Appellant argues that the trial court committed reversible error because he did not specifically request the jury instruction regarding a defendant’s right not to testify and because the court failed to ask appellant whether he understood its significance.  Generally, a trial court has discretion in determining the “propriety of a specific [jury] instruction.”  Alholm v. Wilt, 394 N.W.2d 488, 490 (Minn. 1986).  The trial court should not, however, give a jury instruction on a defendant’s right not to testify unless the defendant personally requests it.  State v. Thompson, 430 N.W.2d 151, 153 (Minn. 1988).  Additionally, the trial court or defense counsel should make a record regarding the defendant’s request.  Id

Although the record in this case indicates that appellant had no objections to the proposed jury instructions that counsel reviewed with the trial court, the record is silent as to whether appellant specifically requested or consented to the right-not-to-testify instruction.  The trial court thus erred by failing to obtain appellant’s explicit consent on the record.  See State v. Duncan, 608 N.W.2d 551, 558 (Minn. App. 2000), review denied (Minn. May 16, 2000) (finding trial court erred by providing right-not-to-testify instruction without defendant’s consent).

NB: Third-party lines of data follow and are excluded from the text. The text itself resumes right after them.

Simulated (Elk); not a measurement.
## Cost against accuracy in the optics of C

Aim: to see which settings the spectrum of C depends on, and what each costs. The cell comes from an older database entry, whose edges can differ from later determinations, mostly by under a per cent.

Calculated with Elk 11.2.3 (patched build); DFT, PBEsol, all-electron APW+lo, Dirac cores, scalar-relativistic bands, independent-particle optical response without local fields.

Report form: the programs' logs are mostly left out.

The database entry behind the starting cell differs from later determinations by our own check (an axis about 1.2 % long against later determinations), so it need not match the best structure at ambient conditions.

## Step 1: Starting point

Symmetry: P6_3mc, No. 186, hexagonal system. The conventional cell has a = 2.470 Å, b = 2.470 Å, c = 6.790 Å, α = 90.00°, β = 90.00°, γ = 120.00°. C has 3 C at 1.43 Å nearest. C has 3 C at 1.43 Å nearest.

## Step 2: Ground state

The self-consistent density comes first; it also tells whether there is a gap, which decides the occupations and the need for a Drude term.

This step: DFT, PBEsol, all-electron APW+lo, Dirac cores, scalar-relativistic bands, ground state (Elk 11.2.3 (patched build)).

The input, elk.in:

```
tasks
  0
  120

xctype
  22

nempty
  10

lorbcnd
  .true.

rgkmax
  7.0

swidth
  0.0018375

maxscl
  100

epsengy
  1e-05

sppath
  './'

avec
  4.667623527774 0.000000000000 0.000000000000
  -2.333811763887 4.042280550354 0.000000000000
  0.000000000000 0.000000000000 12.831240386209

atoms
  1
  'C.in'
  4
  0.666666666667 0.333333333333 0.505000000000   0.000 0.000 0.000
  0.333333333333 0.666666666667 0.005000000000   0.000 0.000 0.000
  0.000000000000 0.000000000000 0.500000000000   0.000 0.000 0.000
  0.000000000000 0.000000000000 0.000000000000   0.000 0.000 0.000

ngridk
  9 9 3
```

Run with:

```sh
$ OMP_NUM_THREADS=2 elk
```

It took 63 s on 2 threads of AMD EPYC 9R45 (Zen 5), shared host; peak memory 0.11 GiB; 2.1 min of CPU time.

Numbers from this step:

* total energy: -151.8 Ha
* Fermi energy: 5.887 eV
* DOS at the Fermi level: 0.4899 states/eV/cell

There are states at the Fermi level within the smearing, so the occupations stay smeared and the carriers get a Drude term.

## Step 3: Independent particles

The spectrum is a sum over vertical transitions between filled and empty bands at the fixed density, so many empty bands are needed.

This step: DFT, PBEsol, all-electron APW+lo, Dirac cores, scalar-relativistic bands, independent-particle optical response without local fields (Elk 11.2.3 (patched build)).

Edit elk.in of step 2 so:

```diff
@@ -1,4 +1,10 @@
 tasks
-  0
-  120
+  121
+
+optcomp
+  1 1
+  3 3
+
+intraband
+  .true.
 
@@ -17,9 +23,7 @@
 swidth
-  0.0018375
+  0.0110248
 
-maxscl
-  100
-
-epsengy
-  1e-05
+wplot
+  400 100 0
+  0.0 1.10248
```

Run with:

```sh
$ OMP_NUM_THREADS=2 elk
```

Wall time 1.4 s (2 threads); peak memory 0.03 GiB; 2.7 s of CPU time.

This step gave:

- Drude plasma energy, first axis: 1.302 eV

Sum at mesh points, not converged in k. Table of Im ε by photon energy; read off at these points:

The fact that a record is silent as to a defendant’s jury instruction preference does not, however, constitute per se reversible error.  Id.  Instead, this court should conduct a harmless-error analysis to determine whether the defendant is entitled to a new trial.  See State v. Mullen, 577 N.W.2d 505, 512 (Minn. 1998) (finding trial court’s erroneous inclusion, without objection from defendant, of jury instruction containing provision of law never enacted was harmless error); State v. Shoop, 441 N.W.2d 475, 480 (Minn. 1989) (applying harmless-error analysis to trial court’s erroneous refusal to include requested jury instruction on accomplice testimony).

An “unobjected-to” error is plain error only if it seriously affects a defendant’s substantial rights and only if it likely played a substantial part in influencing the jury to convict.  See State v. Parker, 417 N.W.2d 643, 647 (Minn. 1988) (applying plain error rule to prosecutorial misconduct in closing arguments).   We cannot say that, in this case, the instruction likely played a substantial part in the jury’s decision to convict.  Although the instruction may have unnecessarily emphasized appellant’s failure to testify in his own defense, it does not constitute reversible error.  Cf. Duncan, 608 N.W.2d at 558 (observing that, where witness credibility was central issue, unrequested jury instruction may have emphasized defendant’s failure to testify but did not constitute reversible error).  A review of the record indicates that the state presented ample evidence to support the jury’s verdict.  S.B.’s testimony was corroborated by the testimony of her friends in whom she confided and the school social worker.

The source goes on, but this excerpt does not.